Playing the Part of the Less & Less Blemished Witness Guided Imagery:
All types of meditative guided imagery can fit under the heading of being a ‘less and less blemished witness’, albeit this meditative witnessing is a form of general guided imagery and can be utilized in almost any context or setting.
Being a less and less blemished witness is focusing (not thinking) on or about one thing or two or three things, e.g., with regard to witnessing just exactly what one is doing at any given time, ideally nothing more nothing less. This meditative witnessing is the ‘sword’ (h’ou t’ou) that cuts out, erases thinking and/or cyclical thinking, so that one can eventually learn to genuinely (without fooling oneself) empty one’s mind completely. That said and yin to yang and yang to yin, even if one truly learns to empty one’s mind, it doesn’t lessen the importance of the various types guided imagery. These descriptions can be a bit confusing to contemplate at first, but using the so-called sword of guided imagery as a step toward totally emptying one’s mind does not in any fashion alleviate the importance of guided imagery as a splendid and healthful practice in and of itself. Meditative emptying of one’s mind AND types of meditative guided imagery are traditionally viewed as both very important, and never a competition between the two – both fall within the traditional context of ‘true meditation’, e.g, the pinnacle of the Eightfold Healthful Path. AND the difference between the two can at times seem trivial or almost nonexistent. Having said that, it is accepted in this tradition that the sword of guided imagery was strategically created as a helpful step toward actually learning to empty one’s mind completely, or what can be coined as the ‘perfect witness’. This even though it is accepted in these arts that nothing is genuinely perfect on this earth.

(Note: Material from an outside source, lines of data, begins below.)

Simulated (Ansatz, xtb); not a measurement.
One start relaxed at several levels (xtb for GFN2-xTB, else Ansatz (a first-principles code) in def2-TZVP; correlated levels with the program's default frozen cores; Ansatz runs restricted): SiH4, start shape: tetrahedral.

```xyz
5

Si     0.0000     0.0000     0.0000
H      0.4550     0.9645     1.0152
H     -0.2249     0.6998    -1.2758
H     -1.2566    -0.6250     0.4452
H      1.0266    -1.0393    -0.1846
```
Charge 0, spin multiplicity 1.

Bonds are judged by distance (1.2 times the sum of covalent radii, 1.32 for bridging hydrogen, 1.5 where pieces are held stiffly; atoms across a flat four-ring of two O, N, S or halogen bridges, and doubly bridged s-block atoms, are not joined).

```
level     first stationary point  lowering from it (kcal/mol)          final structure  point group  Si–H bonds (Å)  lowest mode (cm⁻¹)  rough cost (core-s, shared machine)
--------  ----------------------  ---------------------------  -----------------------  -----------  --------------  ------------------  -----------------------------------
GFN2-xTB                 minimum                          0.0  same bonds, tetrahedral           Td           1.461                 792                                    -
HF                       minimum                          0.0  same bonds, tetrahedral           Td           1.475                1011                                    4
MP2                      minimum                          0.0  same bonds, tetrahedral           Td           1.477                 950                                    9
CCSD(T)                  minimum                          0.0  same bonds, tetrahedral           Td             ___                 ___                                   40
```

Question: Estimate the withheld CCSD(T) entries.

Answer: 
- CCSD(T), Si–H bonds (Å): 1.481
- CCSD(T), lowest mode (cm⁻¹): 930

These practices yin to yang and yang to yin, again traditionally, are associated with diaphragmatic breathing, resonant healing sounds, the Theory of Lightness, True Health, True Relaxation, Opening the Door, aka Parting the Veil, and utilization of the so-coined spiritual eye/third eye (pertinent to the Yin Tang/Stamp Hall acupoint between eyebrows – or in Sanskrit, the forehead chaktra/upper heaven, pertaining to the pineal gland and the hypothalamus gland).
Even though being a less and less blemished witness can be practiced anytime/anyplace (focusing solely on an aspect or aspects of what one is doing or seeing at a particular time/space), it is likely helpful to share this most basic coinciding meditative guided imagery: Therein, one follows this example by working on witnessing one’s breathing, relaxation, and subtle movement – known as:
How Much Gratitude Does One Need to be Healthy?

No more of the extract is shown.